Tierney’s (1998) Theorem 4 show that if P and Q are reversible with respect to \(\pi \) and \(P \succeq _P Q\) then \(P \succeq _E Q\). When \({\mathsf {X}}\) is finite, from Definition 2 we see that \(P \succeq _P Q\) implies that each of the off-diagonal elements of the Mtm P is greater than or equal to the corresponding element of the Mtm Q. Mira and Geyer (1999) show that \(P \succeq _P Q\) implies that the (ordered) eigenvalues P are no larger than those of Q. Since smaller eigenvalues result in smaller asymptotic variance [see the expressions of v(g, P) in (2) and (3)], it follows that \(P \succeq _E Q\). On the other hand, the speed of convergence (of the Markov chain driven by P) to stationarity (\(\pi \)) is determined by its spectral radius, \(\rho (P) :=\hbox {sup} \{|\lambda |: \lambda \in \sigma (P)\}\) (Rosenthal 2003). The smaller the spectral radius, the faster the Markov chain converges. That is, while small asymptotic variance of time average estimators is achieved by having small eigenvalues, faster convergence of the Markov chain requires having small eigenvalues in absolute value. Since \(P \succeq _P Q\) does not imply an ordering on the absolute values of the eigenvalues, P may have slower convergence than Q.
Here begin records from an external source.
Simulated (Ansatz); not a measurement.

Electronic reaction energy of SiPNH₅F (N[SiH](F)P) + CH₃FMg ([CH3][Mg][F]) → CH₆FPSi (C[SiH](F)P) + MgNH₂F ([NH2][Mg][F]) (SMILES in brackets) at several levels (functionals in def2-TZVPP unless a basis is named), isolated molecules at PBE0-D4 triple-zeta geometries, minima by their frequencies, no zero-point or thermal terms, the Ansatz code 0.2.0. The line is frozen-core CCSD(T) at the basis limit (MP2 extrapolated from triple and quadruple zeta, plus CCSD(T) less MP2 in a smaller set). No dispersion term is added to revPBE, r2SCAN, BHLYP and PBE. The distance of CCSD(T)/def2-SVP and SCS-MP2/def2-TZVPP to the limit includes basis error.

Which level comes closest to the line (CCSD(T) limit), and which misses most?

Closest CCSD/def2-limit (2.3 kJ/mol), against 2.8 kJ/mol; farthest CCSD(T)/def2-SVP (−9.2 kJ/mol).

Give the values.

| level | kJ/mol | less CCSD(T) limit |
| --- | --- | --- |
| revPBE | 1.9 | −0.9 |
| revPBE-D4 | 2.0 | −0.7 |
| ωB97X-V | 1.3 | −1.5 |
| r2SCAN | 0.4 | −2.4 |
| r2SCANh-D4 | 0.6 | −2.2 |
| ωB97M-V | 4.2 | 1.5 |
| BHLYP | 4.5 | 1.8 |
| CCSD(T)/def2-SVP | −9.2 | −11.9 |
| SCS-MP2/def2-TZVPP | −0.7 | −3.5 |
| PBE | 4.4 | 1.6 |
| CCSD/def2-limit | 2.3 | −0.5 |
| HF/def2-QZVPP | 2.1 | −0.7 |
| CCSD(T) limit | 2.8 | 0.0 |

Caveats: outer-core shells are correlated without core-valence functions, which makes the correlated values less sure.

3 Improving upon the DA algorithm

We begin with a result showing how Peskun ordering can be used for improving efficiency of DA chains.

3.1 A result improving general state space DA chains

Let \(f_X: {\mathsf {X}}\rightarrow [0, \infty )\) be a probability density function with respect to a \(\sigma \)-finite measure \(\mu \) and f (x, y) be a probability density function on \({\mathsf {X}}\times {\mathsf {Y}}\) with respect to a \(\sigma \)-finite measure \(\mu \times \nu \). The Markov transition density (Mtd) of the DA algorithm presented in the Introduction is given by

$$\begin{aligned} k(x' | x) = \int _{{\mathsf {Y}}} f_{X | Y}(x'|y) f_{Y | X}(y | x) \nu (dy) . \end{aligned}$$

Let \(K(x , \cdot )\) be the corresponding Mtf. As mentioned in the Introduction, K is reversible with respect to \(f_X\) and hence \(f_X\) is invariant for K. So if K is \(\psi \)-irreducible and Harris recurrent, it can be used to estimate means with respect to \(f_X\). A simple sufficient condition for K satisfying these conditions can be found in Hobert (2011). For each \(y \in {\mathsf {Y}}\), let \(k_y (x' | x)\) be a Mtd on \({\mathsf {X}}\) with respect to \(\mu \). Define

$$\begin{aligned} \tilde{k}(x' | x) = \int _{{\mathsf {Y}}} k_y (x'|x) f_{Y | X}(y | x) \nu (dy). \end{aligned}$$

Let \(\tilde{k}(x' | x)\) be a Mtd with corresponding Mtf \(\tilde{K}\). We have the following proposition comparing the Mtf’s K and \(\tilde{K}\).

Proposition 1

1. 1.

   Suppose that for all \(y \in {\mathsf {Y}}\), and \(x' \in {\mathsf {X}}\),

   $$\begin{aligned} \int _{{\mathsf {X}}} k_y (x'|x) f_{X | Y}(x | y) \mu (dx) = f_{X | Y}(x' | y), \end{aligned}$$

   (4)

   that is, \(f_{X | Y}(x'|y)\) is invariant for \(k_y(x' | x)\). Then \(f_X (x)\) is invariant for \(\tilde{k}\).

2. 2.

   If for all \(y \in {\mathsf {Y}}\), and \(x, x' \in {\mathsf {X}}\),

   $$\begin{aligned} k_y (x'|x) f_{X | Y}(x | y) =k_y (x|x') f_{X | Y}(x' | y), \end{aligned}$$

   (5)

   that is, \(k_y\) is reversible with respect to \(f_{X|Y} (x|y)\), then \(\tilde{k}\) is reversible with respect to \(f_X (x)\).

3. 3.

   Assume that (5) holds, and if for all \(A \in \mathbb {B}({\mathsf {X}})\)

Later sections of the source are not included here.